Positioning itself as a mouthpiece for women in Africa and in the diaspora, AWB aims to advance the narrative of contemporary women and girls that is often stifled by cultural stereotypes, and improve realities by harnessing the strengths of strategic partnerships to bring about a positive change in their career lives.
Founder of AWB, Dr. Nkiru Balonwu highlighted the role of women’s contribution towards the betterment of economies around the world and the need for African women to actively participate in decision-making at every level and sphere.
“Women around the world are having a moment in history where their stories and experiences are being brought to the global consciousness. Unfortunately, the perspectives and narratives of African women have been left out of this conversation almost entirely.”

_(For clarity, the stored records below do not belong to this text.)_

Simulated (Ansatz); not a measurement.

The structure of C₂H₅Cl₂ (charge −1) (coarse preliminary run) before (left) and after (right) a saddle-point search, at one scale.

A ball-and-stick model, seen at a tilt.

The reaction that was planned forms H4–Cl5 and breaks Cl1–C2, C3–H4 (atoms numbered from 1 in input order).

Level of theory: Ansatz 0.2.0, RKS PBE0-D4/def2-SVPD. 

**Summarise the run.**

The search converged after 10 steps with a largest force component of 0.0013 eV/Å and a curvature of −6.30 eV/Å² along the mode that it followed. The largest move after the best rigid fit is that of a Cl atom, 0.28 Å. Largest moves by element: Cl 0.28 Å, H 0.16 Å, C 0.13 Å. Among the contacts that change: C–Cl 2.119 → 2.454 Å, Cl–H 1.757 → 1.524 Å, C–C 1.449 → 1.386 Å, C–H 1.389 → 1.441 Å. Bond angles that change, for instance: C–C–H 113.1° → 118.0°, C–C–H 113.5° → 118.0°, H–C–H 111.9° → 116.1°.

She continued on the importance of bringing women to the forefront in order for them to take on roles.
“We’ve had a lot of meetings with different boards; most of the workers are made up of men. And when we had the conversation with them, they said, ‘oh, we can’t find qualified women.’ And so for us… there are really so many qualified women, but it is also about us women putting ourselves forward, bring that narrative out, having women saying ‘we are qualified, see us’ as opposed to wanting to be called.”
With this launch at the United Nations General Assembly (UNGA), AWB hopes to bolster local programming efforts that spotlight African women’s roles across various industries. Some of the ways it plans to achieve this include changing the perception of women and girls; strengthening ties between African women and girls; influencing government policies to positively impact women; positioning female role models to influence young girls; and striking a balance in leadership roles by fast tracking women into leadership roles.
In order to effectively meet these targets, AWB trustee ChiomaAgomo emphasized on the role of male allies in actualising these goals.
“The game changing principle with AWB is their emphasis on recruiting allies from all background – female and male in their workplace – to advance narratives and improve realities for African women and girls. The importance of including male allies in this larger effort for all cannot be understated.”